Kestin Hare & BenRiach

Scottish menswear designer Kestin Hare looks almost childlike as he reminisces about learning to fish with his father.  Perhaps it’s the waxed shop coat he’s wearing – aside from the bright colour, it wouldn’t look out of place on a ghillie – but it feels like he’s taken the entire room at the launch of his Spring Summer collection up to the riverbanks of northern Scotland, or perhaps that’s just the whisky talking. 

Yes, whisky, because this collection has been produced in collaboration with unconventional Scottish distillery BenRiach, and to Hare’s right, in an almost matching work coat is Master Distiller and whisky maven Dr Rachel Barrie. 

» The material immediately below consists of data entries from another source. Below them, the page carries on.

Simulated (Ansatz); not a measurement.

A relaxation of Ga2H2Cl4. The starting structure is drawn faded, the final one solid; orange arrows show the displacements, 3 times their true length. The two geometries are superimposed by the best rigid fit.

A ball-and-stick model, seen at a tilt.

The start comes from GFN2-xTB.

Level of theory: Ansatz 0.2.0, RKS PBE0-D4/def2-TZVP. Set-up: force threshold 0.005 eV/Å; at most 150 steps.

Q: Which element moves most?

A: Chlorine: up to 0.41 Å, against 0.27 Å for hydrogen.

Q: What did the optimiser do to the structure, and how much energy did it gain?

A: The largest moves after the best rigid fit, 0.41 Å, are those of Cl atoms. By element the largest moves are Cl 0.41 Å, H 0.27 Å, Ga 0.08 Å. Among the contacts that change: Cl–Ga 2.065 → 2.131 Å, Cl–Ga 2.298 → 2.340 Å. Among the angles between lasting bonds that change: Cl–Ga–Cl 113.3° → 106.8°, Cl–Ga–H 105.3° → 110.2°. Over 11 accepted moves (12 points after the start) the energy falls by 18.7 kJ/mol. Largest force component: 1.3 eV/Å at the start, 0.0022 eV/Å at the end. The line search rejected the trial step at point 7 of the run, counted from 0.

Barrie and Hare are in fact modelling jackets in the colours of BenRiach’s ten-year-old Curiositas and four cask matured 21-year-old expressions – the former jacket in a dark smoked yellow (for the honeyed stone fruit dram) and the latter a golden sand (for the lemon zest and shortbread of the spirit).   

Other pieces from the collection, referred to as ‘Summer on Speyside’, feature a digital cask print in a lightweight ripstop nylon.  Just don’t crack jokes about their waterproofing. 

The collaboration came about when Edinburgh-based Hare was approached by the distillery.  As well as the childhood link, the designer found himself inspired by the eclectic range of casks in the warehouses at BenRiach, Barrie’s own modern-day playground.  After a series of visits, the collection of functional garments began to take shape as Hare admits to having been “charmed by the process, the whisky, the people and the location”.   

The collection is now available in Hare’s stores, online and in selected retailers worldwide and continues the brand’s quest to champion traditional British production wherever possible, with the dyed items produced in a series of 1970s laundry machines at the mill of waxed cotton pioneers Halley Stevenson of Dundee. 

The collaboration seems to be a natural fit.  In Barrie’s own words, BenRiach has been “exploring the creative possibilities of our Speyside malt for decades,” so it seems only natural that an experimental designer should take this exploration one step further to create a series of hand-crafted garments inspired by the rich stories of the whisky industry.